Finding that a group of unions were likely to succeed on their claim that a recently passed Arizona law violates the Free Speech Clause of the First Amendment, a district court entered a preliminary injunction preventing the law from going into effect. United Food and Commercial Workers Local 99 v. Brewer, No. CV-11-921-PHX-GMS, 2011 WL 4434043 (D. Ariz. Sept. 23, 2011). Judge Murray Snow, a George W. Bush nominee, wrote the opinion
Under Arizona law, employees may authorize their employers to withhold certain amounts from their paychecks and transfer those funds to other organizations, such as charitable organizations, insurance companies, and unions. In April 2011, Arizona Governor Janice Brewer modified this practice by signing into law Senate Bill 1365, known as the “Protect Arizona Employees’ Paychecks from Politics Act.” Ariz. Sess. Laws § 23-361.02. Bill 1365 requires organizations who receive funds withheld from employees’ paycheck to affirm to their employers that none of the funds are being used for political purposes or to specify the percentage of their general funds that are used for political purposes. Id. § 23-361.02(B). Although the law is written to have general application to all payroll deductions, it explicitly excludes a number of deductions. Id. § 23-361.02(E). For instance, deductions for organizations that provide employee health care, retiree, or welfare benefits are excluded. Id. The law also exempts public safety employees, including firefighters and peace officers. Id. § 23-361.02(H). Consequently, public employee unions are not required to comply with the law, despite the fact that unions without public employees are required to comply with the law. See id. § 23-361.02(A).

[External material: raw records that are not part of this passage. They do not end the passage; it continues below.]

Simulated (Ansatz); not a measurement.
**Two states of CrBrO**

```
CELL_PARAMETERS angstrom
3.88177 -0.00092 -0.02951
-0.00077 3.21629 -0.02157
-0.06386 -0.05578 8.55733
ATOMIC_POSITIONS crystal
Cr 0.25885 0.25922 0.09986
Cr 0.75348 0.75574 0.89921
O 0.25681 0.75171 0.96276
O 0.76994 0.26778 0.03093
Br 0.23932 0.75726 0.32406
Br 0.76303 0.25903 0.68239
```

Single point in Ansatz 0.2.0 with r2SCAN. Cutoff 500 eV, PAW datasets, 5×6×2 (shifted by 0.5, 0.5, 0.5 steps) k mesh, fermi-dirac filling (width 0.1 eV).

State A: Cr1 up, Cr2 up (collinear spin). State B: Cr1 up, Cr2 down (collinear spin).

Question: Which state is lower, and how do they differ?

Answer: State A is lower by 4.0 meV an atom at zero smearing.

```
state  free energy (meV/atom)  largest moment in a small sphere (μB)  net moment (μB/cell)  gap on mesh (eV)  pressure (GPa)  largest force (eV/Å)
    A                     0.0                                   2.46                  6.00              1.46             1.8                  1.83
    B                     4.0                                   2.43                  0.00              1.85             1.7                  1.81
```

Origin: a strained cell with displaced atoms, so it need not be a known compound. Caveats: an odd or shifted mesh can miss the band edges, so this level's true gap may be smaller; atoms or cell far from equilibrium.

In May 2011, Plaintiffs United Food & Commercial Workers 99 filed a lawsuit challenging SB 1365’s companion legislation, SB 1363, as unconstitutional. The Plaintiffs later amended their complaint to allege that 1365 is unconstitutional as well, and moved for a preliminary injunction to prevent SB 1365 from going into effect. The American Education Association and other unions (“Plaintiff-Intervenors”) later intervened and also moved for a preliminary injunction.
In its Order, the court addressed the Plaintiffs’ and the Plaintiff-Intervenors’ Motions for Preliminary Injunction. Before addressing the merits of those Motions, though, the court summarily dismissed the Defendants’ arguments that the court lacked subject-matter jurisdiction and that the case was not ripe. The court also held that the Eleventh Amendment to the U.S. Constitution does not bar a suit for “injunctive relief against the Attorney General to prevent him from enforcing an allegedly unconstitutional state law.”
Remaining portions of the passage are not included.